Yandongl writeup of Bellare 2009
This is a review of the paper Bellare_2009_generalized_expectation_criteria_for_bootstrapping_extractors_using_record_text_alignment by user:Yandongl.
This paper studies extraction by inducing alignment between DBLP records and citations. Authors trained a set of CRF models for different tasks such as extraction with alignment and without alignment (no corresponding record). Alignment (AlignCRF) is trained without labeling by using generalized expectation criteria. Parameters are estimated by minimizing the divergence between model expectation and target expectations with L-BFGS algorithm. The objective function is non-convex but local maxima suffices in this task. For extractor (ExtrCRF) the objective function is convex and optimal solutions are guaranteed.

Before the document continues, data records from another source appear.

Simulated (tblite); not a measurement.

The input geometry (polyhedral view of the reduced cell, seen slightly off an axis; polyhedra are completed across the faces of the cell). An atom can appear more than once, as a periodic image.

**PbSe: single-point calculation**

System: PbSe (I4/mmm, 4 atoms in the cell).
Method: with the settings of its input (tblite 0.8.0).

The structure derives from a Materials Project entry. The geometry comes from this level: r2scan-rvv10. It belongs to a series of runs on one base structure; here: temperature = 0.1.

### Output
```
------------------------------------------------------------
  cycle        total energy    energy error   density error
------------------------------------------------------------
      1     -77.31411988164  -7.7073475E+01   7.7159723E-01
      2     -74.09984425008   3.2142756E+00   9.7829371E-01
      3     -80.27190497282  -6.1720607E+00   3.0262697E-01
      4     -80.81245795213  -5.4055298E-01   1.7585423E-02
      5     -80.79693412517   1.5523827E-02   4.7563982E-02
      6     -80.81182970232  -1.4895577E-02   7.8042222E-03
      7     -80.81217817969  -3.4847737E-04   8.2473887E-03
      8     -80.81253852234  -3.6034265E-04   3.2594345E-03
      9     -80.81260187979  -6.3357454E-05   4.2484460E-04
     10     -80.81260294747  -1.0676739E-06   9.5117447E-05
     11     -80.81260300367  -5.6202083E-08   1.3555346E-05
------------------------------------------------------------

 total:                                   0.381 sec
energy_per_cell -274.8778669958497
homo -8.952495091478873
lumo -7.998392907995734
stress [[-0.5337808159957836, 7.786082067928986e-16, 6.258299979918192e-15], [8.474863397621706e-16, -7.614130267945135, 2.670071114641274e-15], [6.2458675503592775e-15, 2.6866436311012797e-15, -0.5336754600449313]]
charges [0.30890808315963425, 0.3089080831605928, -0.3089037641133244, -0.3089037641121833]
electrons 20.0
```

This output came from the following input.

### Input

260 random DBLP records are randomly collected and citation texts are search on the web. Features for AlignCRF and ExtrCRF include character-based ones, domain-specific patterns, regular expressions, etc. AlignCRF has some extra features for alignment task.
In the alignment step, AlignCRF outperforms other traditional approaches such as HMM and Model4 significantly. So is ExtrCRF in extraction step.
One question is that , it seems to me that the most popular techniques for alignment in machine translation still fall into traditional methods such as HMMs and Giza++. Since CRF works so well, maybe time to change to CRF? Or alignment used in machine translation is essentially different from what is used in this paper?